WHEN PEDAGOGICAL COMPETENCE BUILDING CHALLENGES UNIVERSITY TEACHERS’ PROFESSIONAL IDENTITY AND CULTURE
Aalborg University (DENMARK)
About this paper:
Appears in:
ICERI2015 Proceedings
Publication year: 2015
Page: 5433 (abstract only)
ISBN: 978-84-608-2657-6
ISSN: 2340-1095
Conference name: 8th International Conference of Education, Research and Innovation
Dates: 18-20 November, 2015
Location: Seville, Spain
Abstract:
Supervision of master’s thesis at university level is a complex mixture of lecturing, learning support as well as an invitation to participation in research and knowledge development. The role of supervision in university teaching in general seems to be changing from being an almost private and emotional relation between the students and the university teachers into an important means in order to improve efficiency to ensure student completion on time. This implies a dramatic change in the role and professional identity of the supervisor and may affect the student-teacher relationship as well as the concept of academic standard.

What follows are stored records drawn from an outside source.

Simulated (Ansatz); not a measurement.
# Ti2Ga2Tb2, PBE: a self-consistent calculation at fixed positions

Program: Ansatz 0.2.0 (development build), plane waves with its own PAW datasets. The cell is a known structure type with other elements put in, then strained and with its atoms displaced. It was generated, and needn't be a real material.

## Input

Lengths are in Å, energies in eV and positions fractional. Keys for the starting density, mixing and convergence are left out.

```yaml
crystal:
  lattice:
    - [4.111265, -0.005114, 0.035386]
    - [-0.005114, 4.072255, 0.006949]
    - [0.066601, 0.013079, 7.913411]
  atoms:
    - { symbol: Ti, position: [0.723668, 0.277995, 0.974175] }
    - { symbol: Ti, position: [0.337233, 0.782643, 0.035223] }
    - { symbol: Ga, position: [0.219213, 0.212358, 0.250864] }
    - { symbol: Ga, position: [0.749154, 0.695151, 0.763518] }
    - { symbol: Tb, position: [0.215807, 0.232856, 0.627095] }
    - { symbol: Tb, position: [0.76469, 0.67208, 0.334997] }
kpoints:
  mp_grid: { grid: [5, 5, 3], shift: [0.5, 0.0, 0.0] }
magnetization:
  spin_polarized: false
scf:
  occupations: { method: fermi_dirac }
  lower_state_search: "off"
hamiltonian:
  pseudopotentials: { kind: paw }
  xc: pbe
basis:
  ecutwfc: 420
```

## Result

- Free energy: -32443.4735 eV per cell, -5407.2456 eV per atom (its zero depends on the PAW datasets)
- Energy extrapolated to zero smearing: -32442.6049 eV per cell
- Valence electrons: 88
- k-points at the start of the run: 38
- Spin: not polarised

University teachers are often left alone with professional development of supervision skills, though it is an essential qualification within a university known for its problem based learning concept, like Aalborg University, in Denmark. Consequently, there is a need for pedagogical capacity building for supervisors. However, such initiatives may be regarded as a challenge for both university teachers and the staff giving the courses, as they may be perceived as questioning both the teachers’ professional identity and autonomy as well as the concept of supervision as an academic skill.
This paper explores a pedagogical capacity building course and the roles of both course designers and actors. Teachers’ reactions and concerns, as well as the pedagogical challenge when colleagues teach colleagues, and both are part of a transformation process dictated from above are studied.
Consequently, the paper explores the learning condition within university for university teachers and argue why this needs transformations when supervision and supervision skills and responsibility are transformed from being primarily a pedagogical matter into a political and organizational (and economic) issue.
Method:
The authors gave 4 interactive courses for 54 staff. The data consist of field notes from course discussions where participants were engaged in defining a framework for pedagogical competence development in an action research process and from oral and written evaluations. Data is analysed in a theoretical framework drawing on transformative learning (Mezirow), professional knowledge (Eraut; Molander), supervision (Wisker), culture (Hall) and organizational learning (Ohlsson).
Findings:
A need for ‘free’ reflection space.
Different concepts of time emerged within a university culture whose researchers tend to operate on a polychrome notion of time but are now being directed by a management frame based on a monochrome concept of time.
A change of the supervisor role and responsibility from focus on the fruitful process to focus on time management and production.
Striving to sustain the notion of professional identity and academic standards. Keywords:
Supervision, professional identity, educational culture, globalization.